Sure there are those out there who are going to write to me. I can just imagine the amount of e-mail that I'll get from well-meaning folks out there wanting to "educate me" on the superior attributes of the Ruger Mini-14, the SKS, the AR-15, and a host of other rifles.

It is more likely than not that I will be told about how the Ruger Mini-14, Mini Thirty, and Mini-6.8 are all small, lightweight semi-automatic carbines built by one of my favorite U.S. firearm manufacturers, Sturm Ruger.

The Ruger Mini-14 can fire both the .223 Remington cartridge and the similar military 5.56x45mm cartridge. The target model Mini-14 rifles are chambered only for the .223 Remington cartridge. The Mini Thirty uses the 7.62×39mm, and the Mini-6.8 fires 6.8 mm Remington SPC. Of course, being semi-automatic, they can handle 5, 10, 20, or 30 round factory box magazine. Numerous aftermarket magazines and drum mags, believe it or not.

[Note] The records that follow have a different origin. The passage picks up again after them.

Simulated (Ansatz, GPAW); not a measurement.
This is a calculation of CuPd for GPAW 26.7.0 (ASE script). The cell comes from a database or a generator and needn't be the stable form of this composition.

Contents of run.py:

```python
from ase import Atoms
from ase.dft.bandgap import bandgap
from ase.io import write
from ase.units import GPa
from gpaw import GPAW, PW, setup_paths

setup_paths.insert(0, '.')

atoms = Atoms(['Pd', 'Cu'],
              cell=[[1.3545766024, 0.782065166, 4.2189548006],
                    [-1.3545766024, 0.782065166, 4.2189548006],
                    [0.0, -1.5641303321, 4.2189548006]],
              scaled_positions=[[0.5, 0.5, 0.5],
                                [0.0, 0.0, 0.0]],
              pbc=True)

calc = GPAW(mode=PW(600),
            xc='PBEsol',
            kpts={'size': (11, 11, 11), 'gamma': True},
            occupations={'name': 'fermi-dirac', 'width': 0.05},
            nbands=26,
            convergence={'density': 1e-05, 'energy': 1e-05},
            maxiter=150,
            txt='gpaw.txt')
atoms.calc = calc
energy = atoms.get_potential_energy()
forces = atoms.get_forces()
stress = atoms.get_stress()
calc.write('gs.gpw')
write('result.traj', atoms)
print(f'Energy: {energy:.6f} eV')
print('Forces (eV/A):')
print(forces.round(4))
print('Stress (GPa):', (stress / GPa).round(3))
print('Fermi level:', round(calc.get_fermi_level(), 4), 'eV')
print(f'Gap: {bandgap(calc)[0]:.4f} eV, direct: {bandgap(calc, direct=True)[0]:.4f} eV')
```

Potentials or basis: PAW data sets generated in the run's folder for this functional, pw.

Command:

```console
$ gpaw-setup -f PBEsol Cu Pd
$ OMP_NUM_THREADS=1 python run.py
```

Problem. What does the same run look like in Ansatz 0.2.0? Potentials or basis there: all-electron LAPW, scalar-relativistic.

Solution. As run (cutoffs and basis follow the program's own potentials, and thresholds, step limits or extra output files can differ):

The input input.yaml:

In 2008, Ruger began marking many Mini-14 rifles as "RANCH RIFLE" instead of Mini-14 on the receiver.

Why, you ask? Well, these rifles are the most basic models. They generally come in a wood rifle stock and features an 18.5" tapered barrel - although some are available with a 16" barrel. These rifles feature an adjustable ghost ring rear sight and winged front sight. They are sold with a 20 round detachable magazine. However, in some states like California, where high capacity magazines are illegal, they are sold with 5 round magazines instead.

The Ruger "Ranch Rifle" variant has scope bases integrated into the receiver and an ejector that ejects the spent cartridge case at a lower angle to avoid hitting a low-mounted scope. The old original Ruger "Ranch Rifle" rear sight was a folding-type aperture, which would fit under a scope, and lacked a winged front sight. This model will chamber both .223 Remington and 5.56x45mm NATO ammunition.

So now you're asking, what's wrong with the Ruger -- after all, it sounds like a great rifle?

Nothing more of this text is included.